This is not to say that the post-independence period was one of complete calm. There were sporadic communal massacres but these were limited in both scale and duration. However, the massacre of Sikhs on the streets of Delhi in 1984 was, perhaps, one of the strongest ever indicators of the disintegration of the secular fabric of Indian society. According to official figures, over 2,700 Sikhs were brutally burnt, killed, and slaughtered. Countless others were injured, women were raped, and hundreds of homes and shops were looted and destroyed. The word ‘riot’ is often used to describe the events that took place, but it camouflages the true nature of events. There is substantial recorded testimony of victims as well as other citizens of Delhi to show that it was not a riot but a carnage. There was no large-scale rioting between Hindu and Sikh communities. On the contrary, mobs were specifically assigned the task of systematically looting and eliminating Sikh families.
As if to confirm the rapid decline of secularism in India, Muslims were massacred on the streets of Bombay in 1992, and in the state of Gujarat in 2002.
The struggle for justice in all these cases continues. However, the Muslim minority was not the only community that was targeted. Between these two horrific large-scale massacres, social worker Graham Staines and his children were burnt alive in a jeep by a fanatic right-wing group, and numerous Christian nuns and priests were attacked and sexually molested in different parts of northern India.
Citizens’ reports, findings of Commission of Inquiries appointed by governments, newspaper reports, and eyewitness accounts of victims fall clearly indicted the police and the governments. It was not simply an issue of the majority community running riot. In all cases, there was, and is, evidence of the active participation, instigation, and encouragement of the police and governments.
There have been repeated and detailed findings of even the official Inquiry Commission to this effect. As a result of the connivance by the State, few involved in the massacres and the looting have ever been punished.
A study of the riots and carnages that have unfolded in the past two decades will show that the existing criminal justice system completely collapsed when it came to the punishment of the police and members of the majority community. In many cases, police officers indicted by the Inquiry Commissions were, in fact, promoted by the government thus rewarding them for their heinous acts.

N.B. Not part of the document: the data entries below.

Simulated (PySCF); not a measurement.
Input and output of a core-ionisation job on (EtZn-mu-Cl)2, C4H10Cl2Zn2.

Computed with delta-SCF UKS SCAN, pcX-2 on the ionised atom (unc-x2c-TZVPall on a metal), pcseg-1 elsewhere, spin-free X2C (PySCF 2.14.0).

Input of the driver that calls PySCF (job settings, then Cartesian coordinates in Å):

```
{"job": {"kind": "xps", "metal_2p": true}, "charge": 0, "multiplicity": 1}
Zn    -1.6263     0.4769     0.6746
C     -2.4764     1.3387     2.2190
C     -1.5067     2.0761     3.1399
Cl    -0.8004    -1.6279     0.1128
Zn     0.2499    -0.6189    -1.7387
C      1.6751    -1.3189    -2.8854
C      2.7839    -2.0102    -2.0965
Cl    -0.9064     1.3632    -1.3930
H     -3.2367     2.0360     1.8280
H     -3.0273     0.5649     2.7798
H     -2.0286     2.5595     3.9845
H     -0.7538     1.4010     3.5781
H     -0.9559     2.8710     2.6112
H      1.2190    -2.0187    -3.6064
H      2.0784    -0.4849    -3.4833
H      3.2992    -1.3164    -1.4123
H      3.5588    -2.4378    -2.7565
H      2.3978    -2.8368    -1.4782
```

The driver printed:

Religious minorities are deprived of their rights to life and liberty and face routine discrimination. Concerted efforts are being made in different parts of the country to combat the propaganda of hate and violence and strengthen the secular values in society. Together with other human rights organisations and secular groups, members of the Human Rights Law Network have actively intervened in courts to ensure that justice is done for minority communities. The Initiative seeks to intervene in the legal area in order to enable access to
justice for the victims of communalism through cases in courts, and works on training and publications to make people aware of their rights and dispel myths that fuel the rise in communal acts and crimes.
It is a cruel irony that India, a country on its way to becoming a global superpower has the highest number of women dying in childbirth. If the Gender-related Development Index GDI were the best indicator of a nation’s progress, then India’s reality with respect to maternal deaths, poor nutritional status of women, lack of access to healthcare and education for women demonstrates the country’s self-perpetuating backwardness. In rural areas where children and lactating mothers die of starvation, the state budget for nutrition allows them a rupee of 20 cents a day. Women naturally become the first victims of hunger and ill-health.
In India, women are marginalized, their voices stifled and choices restricted in many ways – both ‘modern’ and traditional. Reproductive rights are violated as seen in the conduct of sterilizations and the misuse of technology for sex determination as well as the skewed sex ratio in several parts of the country.
Patriarchal stereotypes continue to manifest themselves in the most violent crimes against women – sati, dowry deaths, witch hunting, acid attacks, domestic violence, and a number of rapes and sexual assaults.
While religious fanatics use the personal laws to debase and dominate women, the recent communal carnage in Gujarat highlighted once again that in situations of conflict women are the first targets both for ‘friendly’ and hostile forces. The specific targeting of women of the minority communities and caste-based violence against Dalit women is well documented.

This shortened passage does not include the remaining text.